4. Cheaper and more convenient
Compared to the public libraries in Shanghai, 2666’s RMB 100 monthly fee or RMB 806 annual rate make it a more affordable alternative.
It is also a more hassle-free option if the reader is seeking English books, which make up about one-third of 2666’s collection. (The Shanghai Library requires registration with your passport and a RMB1,000 deposit before you can borrow foreign books.)
2666 lets you borrow any six items for up to two weeks at a time. Renewing your loans is a cinch too: all it takes is a phone call.
5. The bragging rights
With the owners’ close ties with the publishing industry, 2666 often gets first dibs on items hot off the press, way before they hit regular bookstores and libraries.
The owners’ personal book collections make up about a quarter of the 3,000 books in store and their large network of friends also regularly bring back choice reads from overseas trips.
This boosts the library’s collection of English books and Hong Kong and Western magazines, including the hard-to-find back issues.

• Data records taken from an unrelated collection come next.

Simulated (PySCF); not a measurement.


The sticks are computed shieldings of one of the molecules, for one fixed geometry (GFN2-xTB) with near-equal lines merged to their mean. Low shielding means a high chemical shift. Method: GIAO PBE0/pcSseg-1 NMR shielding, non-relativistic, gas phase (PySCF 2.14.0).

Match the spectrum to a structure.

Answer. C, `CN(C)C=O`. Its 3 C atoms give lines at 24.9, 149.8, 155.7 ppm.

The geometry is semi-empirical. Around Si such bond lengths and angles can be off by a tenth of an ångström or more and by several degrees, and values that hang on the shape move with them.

However, don’t expect to find any banned books here though, 37-year-old BTR adds firmly.
6. A social space
Books, instead of being a solitary affair, are used as a social lubricant to bring together like-minded people at 2666.
Events such as book clubs, talks by visiting writers, filmmakers, photographers and the occasional performance by folk music groups are held three or four times a month (free entry for members or a minimum RMB 20 spend on drinks for non-members).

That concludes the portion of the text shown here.